This is a story about a family and what meal times meant to them over the years. About how important it was to them to have people at the table who were happy. To them, meal times presented opportunities to engage, to exchange ideas, news and views, to have conversation, to bond — and to enjoy one of life’s great pleasures — food. To this family, meal times were truly regarded as their comfort zone.
Rod is Jen’s older brother. Rod is a chef and, as much as Jen loved all things ‘foodie’, she trained as a nurse. Growing up, Rod and Jen were incredibly close. In fact, when they were younger they travelled together to Britain and that’s where Jen met her husband, Philip. Jen and Philip married and he emigrated to Australia, and they had one son named Peter. No matter how far they had to travel, this small family would all get together every Christmas at Rod and Jen’s family home. However, after Rod and Jen’s dad died in 2004 and their mum in 2008, Rod and Jen found that they didn’t get together as much. Whilst Philip’s parents visited Australia twice to join these Christmas gatherings and the whole family enjoyed a momentous family gathering in the UK in 2002, the following year Philip’s parents died within six weeks of each other. The family was suddenly smaller and at times they felt as if they were all orphaned, adrift, devoid of that solid base.
I initially wrote the first draft of this story just after Christmas and I am now writing this post-Easter when only the memories of times together are all that remain. Everything changes but we still celebrate our significant mealtime gatherings with the same gusto, the same conviviality, the same stories— and, happily, new ones too.

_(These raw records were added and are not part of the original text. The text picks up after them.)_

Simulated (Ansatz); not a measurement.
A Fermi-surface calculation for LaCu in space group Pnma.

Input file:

All over the world, people celebrate Christmas and Easter differently and, of course, some countries and religions do not observe these times at all. Even within Australia, there are many different approaches to observing Christmas and Easter. However celebrated, it is generally a time to catch up with family and friends, share a meal, exchange pleasantries, have a myriad of conversations, reflect, reminisce and recall.
So, what was your festive season like? How was Christmas, how was the Easter break? What was your last meal like? Who did you share it with? How did it rate?